But the article said that some of these people have been hired by the places they were working for free, when paid jobs open up. Especially if you're fleeing the crumbling auto industry, this sounds like a great opportunity to get your foot in the door and network somewhere else.
I wasn't paid, I was actually PAYING ruinous rates to go to my unpaid internship in social work as part of my Master's, and it gave me the critical elements I needed on my resume: work experience in my field, and people to call on, places to research, when looking for paid work.
The other advantage I see to this system is that it keeps people's work momentum going. If you worked in one job or field all your life and get downsized out of it, it's easy to believe there is nothing else out there for you, and this can put the kibosh on that kidn of defeatist thinking. If you spend any time at all on the Michigan forums you've seen plenty of that: "the Big Three is going under for the third time, and we'll never work again ever and Michigan will have to be closed down" is a lot of the post content here.
It would make more sense for the government to provide free education -- college, trades, whatever would make the person more employable. Do-nothing jobs created by the government just keeps a person busy but doesn't address the problem of why that person isn't employed. The only exception to this I would make would be where jobs are primarily being done by illegal immigrants. I'd put the unemployed into these type of jobs since it would have the side effect of eliminating the incentive that illegal aliens have for entering the country. Our immigration policy (with respect to both legal and illegal) has a great deal to do with our high unemployment rate.
Quote:
Originally Posted by unocentavo
I think that the government should give a job to anyone who wants it. An entry level job doint anything from sweeping steps of the courthouse to what ever. Most lazy people would not take that kind of work anyway.

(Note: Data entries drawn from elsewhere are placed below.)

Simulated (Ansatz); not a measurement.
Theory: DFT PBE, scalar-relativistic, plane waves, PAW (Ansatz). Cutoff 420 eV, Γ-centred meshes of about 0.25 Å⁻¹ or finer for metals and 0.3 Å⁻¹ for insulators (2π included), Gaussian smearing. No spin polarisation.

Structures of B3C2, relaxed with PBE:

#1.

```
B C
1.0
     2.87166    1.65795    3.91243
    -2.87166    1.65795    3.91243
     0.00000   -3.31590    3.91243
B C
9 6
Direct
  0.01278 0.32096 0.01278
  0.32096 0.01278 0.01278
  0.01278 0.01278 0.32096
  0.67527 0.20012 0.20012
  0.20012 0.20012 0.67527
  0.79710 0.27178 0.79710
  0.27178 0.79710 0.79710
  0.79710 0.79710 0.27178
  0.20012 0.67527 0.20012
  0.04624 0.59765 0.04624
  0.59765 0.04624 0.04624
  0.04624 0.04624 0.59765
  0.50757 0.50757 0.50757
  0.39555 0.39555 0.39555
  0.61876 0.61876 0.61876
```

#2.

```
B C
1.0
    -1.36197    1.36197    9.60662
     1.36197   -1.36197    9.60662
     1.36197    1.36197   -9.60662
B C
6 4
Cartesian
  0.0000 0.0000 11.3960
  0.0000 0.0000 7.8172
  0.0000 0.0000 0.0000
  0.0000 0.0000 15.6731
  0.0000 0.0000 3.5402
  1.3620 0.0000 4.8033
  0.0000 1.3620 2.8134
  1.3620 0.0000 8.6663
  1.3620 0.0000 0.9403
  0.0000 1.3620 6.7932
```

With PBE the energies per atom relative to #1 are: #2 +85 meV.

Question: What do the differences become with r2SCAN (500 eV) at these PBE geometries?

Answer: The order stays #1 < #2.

If companies have jobs available they should be paid jobs...lots of people are unemployed and it is not their fault, you people with a paid job better hang on to them yours could be the next unpaid job
This is corporate greed ...making big profits out of the unemployed.
It's kind of a silly thing to think about, isn't it? There are jobs available. There are unemployed people. Why wouldn't you HIRE those unemployed people for the jobs?
That must be that government logic I don't understand.
Unemployment runs out, and thus, we are still unemployed. If anyone should be put to work, it should be those people living on govt. assistance. When you are unemployed, you are required to always be looking for work, and you are required to report in your searches. (I'm still unemployed, and I have to apply to three jobs each week in order to receive unemployment.) However, what requirements are there to keep getting govt. assistance? Once you get it, as long as you stay "poor" for lack of a better term, you keep getting it.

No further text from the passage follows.